Nan Wang, Weiming Cheng , Hongyan Zhang, Cees J. van Westen , Junnan Xiong , Changjun Liu, Luigi Lombardo 

Abstract

Hydro-morphological processes (HMP, any natural phenomenon contained within the spectrum defined between debris flows and flash floods) pose a relevant threat to infrastructure, urban and rural settlements and to lives in general. This has been widely observed in recent years and will likely become worse as climate change will influence the spatio-temporal pattern of precipitation events. The modelling of where HMP-driven hazards may occur can help define the appropriate course of actions before and during a crisis, reducing the potential losses that HMPs cause in their wake. However, the probabilistic information on locations prone to experience a given hazard is not sufficient to depict the risk our society may incur. To cover this aspect, modeling the loss information could open up to better territorial management strategies.

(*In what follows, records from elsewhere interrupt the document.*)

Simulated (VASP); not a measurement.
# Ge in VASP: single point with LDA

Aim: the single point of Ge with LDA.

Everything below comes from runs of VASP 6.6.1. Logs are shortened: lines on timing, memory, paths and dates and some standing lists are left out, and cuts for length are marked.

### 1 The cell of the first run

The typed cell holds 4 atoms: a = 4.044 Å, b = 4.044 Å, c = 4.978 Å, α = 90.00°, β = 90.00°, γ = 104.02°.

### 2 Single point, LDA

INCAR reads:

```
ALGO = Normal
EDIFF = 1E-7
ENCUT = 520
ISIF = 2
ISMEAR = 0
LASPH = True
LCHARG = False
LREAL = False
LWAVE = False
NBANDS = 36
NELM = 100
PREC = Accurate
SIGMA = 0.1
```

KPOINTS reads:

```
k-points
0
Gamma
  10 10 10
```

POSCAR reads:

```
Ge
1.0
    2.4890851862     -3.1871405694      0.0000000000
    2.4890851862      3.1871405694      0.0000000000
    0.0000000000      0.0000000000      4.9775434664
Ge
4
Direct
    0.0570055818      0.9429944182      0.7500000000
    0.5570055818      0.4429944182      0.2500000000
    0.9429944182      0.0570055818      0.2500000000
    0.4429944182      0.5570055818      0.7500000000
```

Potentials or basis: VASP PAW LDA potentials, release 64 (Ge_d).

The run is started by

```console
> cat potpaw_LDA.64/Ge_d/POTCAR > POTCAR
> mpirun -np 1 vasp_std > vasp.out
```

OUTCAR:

In this work, we made use of the HMP catalogue of China. This catalogue reports reliable records from 1985 to 2015 across the whole Chinese territory. Specifically, we implemented the Light Gradient Boosting (LGB) classifier to model the impact level that locations across China have suffered from HMPs over the thirty-year record. In doing so, we estimated spatial probabilities of certain HMP impact, something that has yet to be tested in the natural hazard community, especially over such a large spatio-temporal domain.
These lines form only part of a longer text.